The job board industry is estimated to generate around $20 billion per year on a global basis. That’s right, billion with a ‘b’. I don’t about you, but when I get into billions of dollars in revenue, I have trouble thinking “hmm, job boads dead!”  Maybe I’m biased.

Seriously, though: how does an idea like ‘job boards dead’ take hold? Well, before I answer that, let me propose a definition of a job board: it is a platform for bringing candidates and employers together. The candidate wants a job, the employer wants an employee (or contractor, as it were), and when the two connect, they can both achieve their goals. In the 90s, a job board was literally ‘classifieds online’. As the industry matured and technology advanced, so did job boards. You could have an open resume database – LinkedIn. You could have Google Adwords for hiring – Indeed. You could have a marketplace – Upwork. And so on. What was once an online copy of newspaper classifieds has now become a mix of different models. But each service, at its core, is still seeking to achieve the same objective: to bring candidates and employers together.

So how did the ‘job boards are dead’ mantra get started? I remember it gaining traction in the early days of social media, when social evangelists were promising the sky for their technologies. It was useful to have a foil when promoting social recruiting, and job boards were a handy option. Sites like Monster and CareerBuilder had become bloated, overpriced, and full of themselves, so they made easy targets. Yet even as the industry demise was being proclaimed, that same industry continued to grow. Then, as each new recruiting trend rose (AI! programmatic! etc.), the evangelists promoting those trends resurrected the cry that ‘job boards are dead’ and ‘recruiting is broken’.

I guess you can see how the idea might get stuck in a person’s head.

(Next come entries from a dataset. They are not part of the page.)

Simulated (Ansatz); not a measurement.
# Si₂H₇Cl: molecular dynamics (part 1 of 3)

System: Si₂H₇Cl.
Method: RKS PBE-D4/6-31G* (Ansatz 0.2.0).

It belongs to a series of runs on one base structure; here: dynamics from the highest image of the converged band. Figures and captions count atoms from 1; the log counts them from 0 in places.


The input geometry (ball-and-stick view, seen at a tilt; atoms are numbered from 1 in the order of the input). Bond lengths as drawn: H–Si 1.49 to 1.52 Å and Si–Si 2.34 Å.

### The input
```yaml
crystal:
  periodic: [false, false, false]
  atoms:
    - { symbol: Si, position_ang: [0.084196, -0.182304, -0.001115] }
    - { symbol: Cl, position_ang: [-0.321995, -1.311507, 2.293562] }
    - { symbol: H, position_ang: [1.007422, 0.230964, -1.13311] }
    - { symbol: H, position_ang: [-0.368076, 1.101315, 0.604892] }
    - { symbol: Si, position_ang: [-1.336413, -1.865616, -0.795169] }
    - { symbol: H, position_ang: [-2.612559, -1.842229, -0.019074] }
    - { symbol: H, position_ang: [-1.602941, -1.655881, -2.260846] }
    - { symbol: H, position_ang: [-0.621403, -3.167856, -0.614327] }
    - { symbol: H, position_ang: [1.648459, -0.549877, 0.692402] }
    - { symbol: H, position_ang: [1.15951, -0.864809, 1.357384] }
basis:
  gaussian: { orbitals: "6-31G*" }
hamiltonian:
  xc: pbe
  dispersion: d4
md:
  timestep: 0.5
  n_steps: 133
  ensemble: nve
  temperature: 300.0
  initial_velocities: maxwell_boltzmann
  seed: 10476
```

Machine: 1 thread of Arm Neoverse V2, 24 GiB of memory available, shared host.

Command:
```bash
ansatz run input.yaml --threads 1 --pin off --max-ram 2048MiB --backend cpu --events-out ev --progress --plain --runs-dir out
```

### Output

So what’s the reality? First, the moniker ‘job board’ is outdated – but it’s not going anywhere. Everyone understands that a job board is where someone finds a job. It’s not an accurate term, just like ‘cell phone’ doesn’t begin to describe the mobile computers we stick in our pockets. But that doesn’t matter – it’s a term that is stuck in peoples’ heads. Second, tech evangelists will always need something to promote against – that’s just how things work. I do it, you do it, we all do it. And finally – as you may have noticed from how I describe the ‘job board and recruitment marketing industry’, our industry is continuing to grow and evolve. Job boards have proven to be very good at adapting and absorbing in order to remain competitive. The world’s largest tech companies understand this: Microsoft, Facebook, and Google are all making long term investments in recruiting.

So yeah…are job boards dead? Not really.